Predictive Model Methodology

Full transparency on how PropsBot Golf Intelligence builds matchup win probabilities, scoring props, and confidence scores. Everything below is the actual pipeline — inputs, methods, parameters, and live backtest performance.

What we model

We generate probabilistic forecasts for every PGA Tour event. Some outputs are directly observed (odds, scores, lines); most are derived from a Monte Carlo simulation over player skill distributions.

Derived outputs

Observed inputs we surface

Inputs

Methods

(a) Monte Carlo matchup simulation

We run 10,000 simulated tournaments per event. Each player's per-round score is drawn from a Normal distribution centered on their blended SG projection and widened by per-player variance estimated from history. Scores are integer-rounded (golf is a discrete game) and all players in a group share a round shock term so matchup correlation is preserved on bad-weather days.

(b) Bayesian confidence score

Each projection blends a season prior (long-run SG baseline) with a recent-course-type likelihood (how the player has fared at similar venues). The posterior width determines the confidence score — tight posterior = high confidence, wide posterior = low confidence.

(c) Dead-heat EV (3-ball) & push EV (2-ball)
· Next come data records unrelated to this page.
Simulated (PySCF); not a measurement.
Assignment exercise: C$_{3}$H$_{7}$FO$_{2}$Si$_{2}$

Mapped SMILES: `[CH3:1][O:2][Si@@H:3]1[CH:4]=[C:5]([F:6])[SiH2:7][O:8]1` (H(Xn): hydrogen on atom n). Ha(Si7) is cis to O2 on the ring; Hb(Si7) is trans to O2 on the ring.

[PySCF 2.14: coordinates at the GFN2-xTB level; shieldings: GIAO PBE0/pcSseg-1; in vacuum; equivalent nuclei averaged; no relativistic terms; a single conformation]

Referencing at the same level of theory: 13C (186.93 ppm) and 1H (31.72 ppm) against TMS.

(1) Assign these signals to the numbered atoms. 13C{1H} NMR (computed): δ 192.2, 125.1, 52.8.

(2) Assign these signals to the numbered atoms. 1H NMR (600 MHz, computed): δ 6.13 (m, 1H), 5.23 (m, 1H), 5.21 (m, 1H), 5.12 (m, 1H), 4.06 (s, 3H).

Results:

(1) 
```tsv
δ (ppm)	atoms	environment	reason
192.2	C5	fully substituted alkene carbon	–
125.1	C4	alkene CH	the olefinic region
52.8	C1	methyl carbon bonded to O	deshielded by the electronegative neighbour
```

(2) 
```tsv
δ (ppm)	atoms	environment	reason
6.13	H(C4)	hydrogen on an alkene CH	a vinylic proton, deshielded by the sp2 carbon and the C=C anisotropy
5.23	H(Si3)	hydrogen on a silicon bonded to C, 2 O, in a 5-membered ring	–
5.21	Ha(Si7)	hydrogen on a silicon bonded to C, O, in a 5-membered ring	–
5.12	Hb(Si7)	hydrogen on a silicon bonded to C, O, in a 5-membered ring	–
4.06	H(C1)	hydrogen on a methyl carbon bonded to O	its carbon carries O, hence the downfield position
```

3-ball markets settle with dead-heat rules on ties, so our EV calculation weights a tied outcome at 1/N payout. 2-ball markets typically push on ties (stake returned) — we account for the tie probability explicitly from the sim instead of rolling it into win probability.

(d) Anomaly detection

For every market, we compute a z-score of the book's implied probability against the model's probability across the field. High-|z| entries surface as Edge Finder picks; low-|z| entries are labeled "book-aligned."

(e) Vig removal before EV

Every edge percentage on this site is computed against a de-vigged fair implied probability, not the raw book line. For outright winner markets we sum implied probabilities across the full field (the overround is typically 1.20-1.30 on a PGA event, i.e. 20-30% of hold), then normalize each player's implied probability by that overround. Without this correction every "+5% edge" we displayed would have been roughly break-even after vig. The current winner-market overround is published live in /golf-data.json under bookVigInfo.winner.overround.

(f) Learned course fit

Course fit is a sample-size-weighted blend of (1) a hand-curated trait prior — does the course reward power, accuracy, scrambling, putting? — and (2) a learned signal computed from each player's historical strokes-gained residual vs the field at the same course over the last 5 years. The blend uses Bayesian shrinkage with k=2: a player with n=2 prior appearances at this course gets 50% weight on the learned signal, n=5 gets 71%, players with no prior data fall back fully to the trait prior. The residuals are derived from BDL's player_round_stats endpoint with round_number=-1 for tournament totals. The per-player learned-vs-prior breakdown is exposed under player.learnedCourseFit in the JSON.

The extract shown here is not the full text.